Pen-and-ink illustration of a small Northern Ireland business owner checking import paperwork beside stacked goods, with a small tucked-away Ulster Banner-style Northern Ireland flag as the only coloured element

HMRC has updated its guidance on the Duty Reimbursement Scheme for businesses that moved “at risk” goods into Northern Ireland and paid, deferred or used state aid to waive EU import duty.

For many small firms this will not be a daily admin issue. But for importers, wholesalers, retailers, agents and ecommerce businesses with Northern Ireland movements in their records, the update is worth checking now because one deadline is close. HMRC says claims for duty paid between 1 January 2021 and 30 June 2023 must be made by 30 June 2026.

The scheme can apply where goods brought into Northern Ireland later meet conditions that mean the EU duty should be repaid or remitted. That can include goods sold for physical retail in Northern Ireland, moved onwards to Great Britain, exported outside the UK and EU, consumed in Northern Ireland, permanently installed there, or destroyed there.
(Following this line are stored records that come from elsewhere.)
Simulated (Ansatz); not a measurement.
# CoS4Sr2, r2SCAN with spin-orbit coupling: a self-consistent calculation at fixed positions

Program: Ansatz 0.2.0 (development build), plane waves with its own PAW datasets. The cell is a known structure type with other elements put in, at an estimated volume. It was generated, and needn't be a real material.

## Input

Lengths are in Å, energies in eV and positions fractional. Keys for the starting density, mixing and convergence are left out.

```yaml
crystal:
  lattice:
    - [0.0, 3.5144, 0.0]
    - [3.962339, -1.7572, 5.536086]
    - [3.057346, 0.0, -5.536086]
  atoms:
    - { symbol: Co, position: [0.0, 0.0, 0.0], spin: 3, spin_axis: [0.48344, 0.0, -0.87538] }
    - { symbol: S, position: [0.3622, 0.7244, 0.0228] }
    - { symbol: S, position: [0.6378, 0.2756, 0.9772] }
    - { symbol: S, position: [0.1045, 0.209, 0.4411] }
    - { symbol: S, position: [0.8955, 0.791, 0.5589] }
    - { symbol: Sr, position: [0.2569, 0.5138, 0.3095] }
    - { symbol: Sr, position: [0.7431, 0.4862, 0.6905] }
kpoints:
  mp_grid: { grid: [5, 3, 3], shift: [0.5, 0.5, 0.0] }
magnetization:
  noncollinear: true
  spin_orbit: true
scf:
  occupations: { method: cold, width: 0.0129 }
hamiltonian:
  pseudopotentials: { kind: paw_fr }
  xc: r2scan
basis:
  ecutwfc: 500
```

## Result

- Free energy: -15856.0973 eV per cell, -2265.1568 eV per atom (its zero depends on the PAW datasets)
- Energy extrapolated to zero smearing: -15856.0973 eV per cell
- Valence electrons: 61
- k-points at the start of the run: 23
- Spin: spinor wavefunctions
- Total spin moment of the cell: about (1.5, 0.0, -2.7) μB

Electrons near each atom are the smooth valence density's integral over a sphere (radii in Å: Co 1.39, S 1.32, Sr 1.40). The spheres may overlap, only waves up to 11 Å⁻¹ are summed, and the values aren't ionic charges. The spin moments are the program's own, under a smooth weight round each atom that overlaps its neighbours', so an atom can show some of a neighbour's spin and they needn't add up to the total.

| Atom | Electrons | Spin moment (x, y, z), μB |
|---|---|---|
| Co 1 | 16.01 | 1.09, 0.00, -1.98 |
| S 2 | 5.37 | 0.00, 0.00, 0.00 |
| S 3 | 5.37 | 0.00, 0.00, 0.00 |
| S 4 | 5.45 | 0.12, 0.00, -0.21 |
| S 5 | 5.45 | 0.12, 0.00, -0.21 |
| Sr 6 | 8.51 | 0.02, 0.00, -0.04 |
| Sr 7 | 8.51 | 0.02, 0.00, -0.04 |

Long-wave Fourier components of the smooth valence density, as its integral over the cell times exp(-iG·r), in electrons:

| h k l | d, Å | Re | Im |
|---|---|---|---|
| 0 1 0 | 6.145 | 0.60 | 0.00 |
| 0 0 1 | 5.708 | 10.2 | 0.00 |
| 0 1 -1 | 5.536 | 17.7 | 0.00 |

The practical point for SMEs is simple: if the business has older Northern Ireland import movements, now is the time to check whether there is a recoverable duty cost sitting in the files.

Who the scheme may affect

HMRC says a claim can be made by the importer for the original “at risk” movement into Northern Ireland, or by an agent or representative acting for that importer. If a business is not resident or established in the UK, it must use a UK-established agent or representative to submit the claim.

That matters for small firms because Northern Ireland trade can involve several parties: suppliers, freight agents, customs intermediaries, distributors and end customers. Before spending time on a claim, the business should confirm who paid, deferred or waived the duty, who holds the evidence, and who is authorised to act.

The amounts may be modest on a single consignment but meaningful across repeated shipments. A shop, parts supplier, online seller or trade wholesaler may have multiple movements from the period covered by the deadline.

What can be claimed

The guidance says businesses may be able to claim repayment of import duty paid, claim remission of import duty deferred, or reclaim state aid used to waive duty through the Customs Duty Waiver Scheme.

For goods moved from Great Britain to Northern Ireland, HMRC says businesses can claim for the full amount where the conditions are met. For imports into Northern Ireland from outside the UK or EU, a claim may cover the difference if the EU duty was higher than the UK duty at the time of import.

Businesses do not necessarily need every item in a consignment to qualify. HMRC gives the example of a consignment where only some goods meet the conditions, with a claim then made for the relevant portion of duty. That could be useful for small firms whose goods were split between different destinations or uses.

Evidence is the key admin task

The scheme is evidence-led. HMRC says claims will be rejected if the business does not provide enough evidence to show the conditions are met. The examples include sales invoices, receipts, contracts, inventory records, VAT records, customer orders, delivery confirmation, transport documents, packing lists, manifests, bills of lading and export declarations.

For SMEs, this is where the deadline can become operationally awkward. The older period reaches back to 2021, so relevant paperwork may be in archived email accounts, freight portals, accounting systems or customs agent records. Businesses should avoid leaving the evidence search until the final week.

It is also sensible to keep the claim work separate from wider tax and accounting routines. BritishSME has previously covered how small firms should prepare for Making Tax Digital for Income Tax, and the same basic lesson applies here: clean records make compliance tasks less painful when deadlines arrive.

What small firms should do now

First, identify whether the business moved any “at risk” goods into Northern Ireland from 1 January 2021 onwards. Then split the review into older claims, where the 30 June 2026 deadline may apply, and later claims, where HMRC says the deadline is normally within three years of notification of the duty.

Second, check whether goods stayed in Northern Ireland, moved to Great Britain, were exported outside the UK and EU, were sold for retail, were finally consumed, were installed permanently, or were destroyed. Those facts shape the evidence needed.

Third, contact customs agents, freight providers or internal finance staff early if they hold documents. If an agent is submitting the claim, make sure the authorisation position is clear.

This is not a reason for every small business to open a customs project. But for firms with Northern Ireland movements, it is a useful prompt to look for possible recoveries before an old-period deadline passes.